First, define a continuous tent map $w$ on $[1,2]$ define $w$ with $w(1)=w(2)=0$, and $w(3/2)=4$. Then define $w:[0,+\infty)\to [0,+\infty)$ by pasting scaled versions of this tent infinitely on both sides so that the graph consists of a sequence of congruent triangles.

Then for every open non-empty $U\subset [0,+\infty)$, there are
$k\in\mathbb{Z}$ and $m\in\mathbb{N}$ such that $$r>m \ \to \ [0,2^{k+2r}]\subset w^{2r}(U).$$ (This is proved In Silverman - On Maps with Dense Orbits and the Definition of Chaos, p 360.)

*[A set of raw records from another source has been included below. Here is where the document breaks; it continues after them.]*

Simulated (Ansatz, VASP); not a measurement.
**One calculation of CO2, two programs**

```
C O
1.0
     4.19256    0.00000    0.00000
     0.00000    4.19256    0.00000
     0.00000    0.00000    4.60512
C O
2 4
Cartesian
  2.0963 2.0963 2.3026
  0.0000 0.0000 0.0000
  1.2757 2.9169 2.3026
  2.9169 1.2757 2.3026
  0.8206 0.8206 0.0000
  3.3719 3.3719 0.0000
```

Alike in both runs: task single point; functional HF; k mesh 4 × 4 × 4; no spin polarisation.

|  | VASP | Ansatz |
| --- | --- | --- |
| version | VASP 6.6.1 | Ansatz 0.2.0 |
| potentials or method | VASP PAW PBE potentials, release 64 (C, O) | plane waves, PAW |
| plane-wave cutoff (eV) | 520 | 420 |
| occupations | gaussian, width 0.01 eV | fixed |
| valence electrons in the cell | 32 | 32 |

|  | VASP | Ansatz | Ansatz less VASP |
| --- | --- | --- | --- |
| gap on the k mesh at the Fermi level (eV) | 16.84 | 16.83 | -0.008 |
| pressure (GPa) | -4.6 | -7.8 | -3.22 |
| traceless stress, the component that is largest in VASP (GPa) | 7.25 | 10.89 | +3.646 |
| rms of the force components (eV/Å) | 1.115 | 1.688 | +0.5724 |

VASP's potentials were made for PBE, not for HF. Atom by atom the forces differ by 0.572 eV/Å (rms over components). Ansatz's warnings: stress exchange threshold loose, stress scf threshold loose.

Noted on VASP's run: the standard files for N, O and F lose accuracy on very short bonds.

Now define $v:[0,+\infty)^n\to [0,+\infty)^n$ by $v(x_1,...,x_n)=(w(x_1),...,w(x_n))$. Let $U\subset [0,+\infty)^n$ be open and non-empty. There are $U_i\subset [0,+\infty)$, such that $U_1\times...\times U_n\subset U$. From the above property of $w$ there are $k_1,...,k_n\in\mathbb{Z}$ and $m\in\mathbb{N}$ such that $$r>m \ \to \ [0,2^{k_1+2r}]\times...\times[0,2^{k_m+2r}] \subset v^{2r}(U_1\times...\times U_n)\subset v^{2r}(U)$$

Now $[0,+\infty)^n$ is homeomorphic to $W=[0,+\infty)\times(-\infty,+\infty) ^{n-1}$ and the boundaries are also homeomorhpic. Below I will view $v$ as a map on $W$. Then the set $\{(x_1,...,x_n), x_1=0\}$ is invariant with respect to $v$. Also, if $U\subset W$ is open and nonempty, then $\bigcup v^{r}(U)= W$.

Let $h:\mathbb{R}^n\to \mathbb{R}^n$ be the reflection $h(x_1,...,x_n)=(-x_1,x_2,...,x_n)$. Define $f:\mathbb{R}^n\to \mathbb{R}^n$ by

$$f\left(x_1,...,x_n\right)=\left\{\begin{array}{ll} h(v(x_1,...,x_n)) & x_1\ge 0 \\ v(h(x_1,...,x_n)) & x_1\le 0 \end{array}\right.$$

When $x_1=0$, $h$ does nothing, but also since $v$ maps boundary points into boundary points, the first coordinate of $v(x_1,...,x_n)$ is $0$. So the map is well-defined and continuous. Observe that $f^2|_{W}=v^2$, and so if $U\subset \mathbb{R}^n$ is open and nonempty, one can show that $\bigcup f^{r}(U)= \mathbb{R}^n$, which implies Topological Transitivity.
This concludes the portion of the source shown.